In the first and final installment of the Junior College Constitution’s analysis of the Seth Reiss era, we would first like to give you some background on the columnist who has redefined the meaning of sleeping one’s way to the top. That’s right Seth Reiss slept with every member of the JCC staff in order to become a columnist, and this year will be his final year because, well…
Seth Reiss: There is just no one else to sleep with in that newsroom. It’s become boring. I always said that once sleeping with the JCC staff became tedious and mind-numbing, I would quit. I think I owe it to my fans to go out on a high note, preferably a high C-sharp if possible.
JCC: Seth, you have barely been a columnist for a year, and in that time, you have revolutionized several things. One is a style of writing. How would you describe your style?
SR: Poor at best. I started and patented the Poor Style when I realized I had a certain flair for writing sentences that weren’t very descriptive, occasionally didn’t make sense and often were in a language other than English. (Begins laughing to himself) The funny thing is, I don’t know any other languages, even though I seem to have the ability to type in tongues. But then again, I’m typing so how could I do anything in tongues? The whole thing is very confusing. What was the question?
JCC: In your era you have also revolutionized the way you go about writing your columns, correct?
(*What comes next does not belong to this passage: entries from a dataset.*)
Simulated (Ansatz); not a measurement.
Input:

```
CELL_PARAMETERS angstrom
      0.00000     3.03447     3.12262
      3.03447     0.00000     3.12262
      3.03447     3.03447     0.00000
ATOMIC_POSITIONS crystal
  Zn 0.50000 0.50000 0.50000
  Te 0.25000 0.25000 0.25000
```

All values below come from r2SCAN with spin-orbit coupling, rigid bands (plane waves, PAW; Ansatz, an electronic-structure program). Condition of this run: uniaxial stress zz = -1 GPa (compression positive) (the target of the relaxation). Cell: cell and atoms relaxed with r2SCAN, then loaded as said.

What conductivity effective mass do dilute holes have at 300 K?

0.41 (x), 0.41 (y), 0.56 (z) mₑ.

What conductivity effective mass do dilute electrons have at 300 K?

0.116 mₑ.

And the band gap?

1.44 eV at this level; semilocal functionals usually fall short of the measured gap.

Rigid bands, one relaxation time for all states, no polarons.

SR: (Begins picking nose) Whoa! I really snagged one there. Check this out. (He shows the booger to me. It is indeed very large. I am impressed to say the least). Um … yeah. Well before I write a column, I like to live what I am writing. For example, in a column I wrote more than a month ago, there was a squirrel who said he had rabies. I spent six months before writing that becoming a squirrel with rabies. Um, it was difficult at first, but I think it definitely added a feeling of realism to the piece. Even though the squirrel had a small part, only having the line, ‘I have rabies,’ I’d like to remind everyone that there are no small parts in my columns, only small squirrels with mange. Um … in about two months, I am going to write a humor column talking about the civil wars in Asia, and in order to do that, I am actually going to become an Asian peasant. It will be a complicated process, but anything for that authenticity which many authors try to achieve.
JCC: With so many columns under your belt, you have also developed a way of writing a column when you are out of ideas. Could you explain that?
SR: (Goes to answer telephone though it wasn’t even ringing) Hello? Hello? Yes, I’ll be there soon. (He hangs up phone). Oh yes, when I am out of ideas, I am a big fan of plagiarism. Let’s face it, it’s quick and easy. I would say 75 percent of my columns are plagiarized, and the other 25 percent are a product of heavy paraphrasing. For something many elites call, ‘The Worst Academic Offense,’ I think they are forgetting how much fun it is to not do anything and pass off other people’s work as your own. Show tune time!
At this point in the interview, Seth brought out his 27-key Casio Keyboard and began playing the opening scene from Joseph and the Amazing Technicolor Dreamcoat. He urged me to sing along, but I didn’t know the words. And quite frankly, I don’t think he did either.
JCC: So you like show tunes?
SR:(Opening eyes and coming out of his show tune trance) Who are you? What are you doing in my office? Get out get out get out get out get out! Out! You aren’t allowed to slide head first in little league, you’re out! Threw a dodge ball at your wee wee, and you’re out! You just picked out curtains with your ‘friend’ … You’re out! I love show tunes! Continue with the interview!
JCC: Do you think your column has ever enriched the lives of your readers?
SR: Nope.
JCC: Do you think your column has ever moved people to protest about important issues?
SR: Heavens no.
JCC: Well, what kind of legacy do you want to leave behind?
SR: (Begins to shrug shoulders for 10 minutes) Legacy, legacy, legacy … where for art thou legacy… Oh! It’s behind your right ear. (He reaches behind my ear and pulls out what he believes is legacy, yet there is nothing in his hand) Bet you didn’t know you had that behind your ear, did ya? (Suddenly gets serious) I want my legacy to be that of a hard-hitting journalist.
JCC: Seth, is this really your last column? Do you really think you can exit stage left on the High C you plan to go out on?
SR: (Glares angrily for 20 minutes) First, these two-part questions have to stop I can only handle so much at a time. Second, I’m sure I’ll stick around until I’m either really hated, or until someone on the JCC staff gets the clap.
JCC: In your time as a columnist, you have really developed a way to end a column. Some find it annoying, others find it annoying. Could you share your secret for ending these literary works?
SR: Maybe.
Seth Reiss, a junior in the College of Communication, is a weekly columnist for The Daily Free Press.